Break dancing to be olympic sport

According to current FIVB rules, female beach volleyball players have the option of playing in shorts or a one-piece swimsuit.[76][77] Most players, however, prefer the two-piece bikini.[78] Competitors such as Natalie Cook[79] and Holly McPeak have confirmed the FIVB’s claims that the uniforms are practical for a sport played on sand during the heat of summer, with McPeak saying that the two-piece is more comfortable and allows for a greater range of motion while the one-piece has the further problem of trapping sand.[78] British Olympian Denise Johns claimed that the regulation uniform is intended to be “sexy” and to draw attention.[80] Other players have argued that the bikini is tied to the sport’s “beach culture”.[81]
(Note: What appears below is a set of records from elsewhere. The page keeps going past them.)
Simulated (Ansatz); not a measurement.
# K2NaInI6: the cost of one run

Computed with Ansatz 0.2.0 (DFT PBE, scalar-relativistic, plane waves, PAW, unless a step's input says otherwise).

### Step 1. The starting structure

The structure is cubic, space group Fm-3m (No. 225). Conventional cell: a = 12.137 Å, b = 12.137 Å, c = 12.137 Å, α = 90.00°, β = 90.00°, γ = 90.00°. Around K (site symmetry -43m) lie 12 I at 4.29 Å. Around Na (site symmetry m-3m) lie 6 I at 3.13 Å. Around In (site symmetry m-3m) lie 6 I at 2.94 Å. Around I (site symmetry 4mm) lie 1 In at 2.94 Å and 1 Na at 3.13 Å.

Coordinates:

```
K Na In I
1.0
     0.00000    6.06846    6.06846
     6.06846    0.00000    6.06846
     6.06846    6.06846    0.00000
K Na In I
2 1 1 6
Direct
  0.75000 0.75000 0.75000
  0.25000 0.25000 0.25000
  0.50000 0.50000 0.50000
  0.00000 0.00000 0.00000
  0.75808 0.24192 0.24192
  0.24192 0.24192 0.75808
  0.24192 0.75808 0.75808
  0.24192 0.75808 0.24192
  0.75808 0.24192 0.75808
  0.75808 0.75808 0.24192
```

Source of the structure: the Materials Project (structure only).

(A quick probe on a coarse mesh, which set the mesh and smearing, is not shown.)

Was going to say that I had seen synchronised diving before the Olympics. I’m sure it has everything to do with the physical attractiveness of the divers and being cheap programming for regional sports networks in the USA, especially summer when it’s only baseball going on of the bug 4 USA sports

Well, the main purpose of the Olympiad, now that there’s no more Soviet bloc to endlessly suck up to with one nakedly rigged contest after another, is to showcase activities which were cool 25 years ago, and since all the events in question were, in fact, cool 25 years ago, they get a big thumbs-up from me! :grin:

I’m definitely going to be there for breakdancing because it’s one of those things that’s just really cool to watch. However, I’m also interested in hearing the analysis, in particular the exact judging criteria. There are going to be a whole lot of new terms, and it’s going to take some doing to make them clear to an audience that’s new to this. I kind of feel the same way anytime some boxing guru tries to explain what “ring generalship” is.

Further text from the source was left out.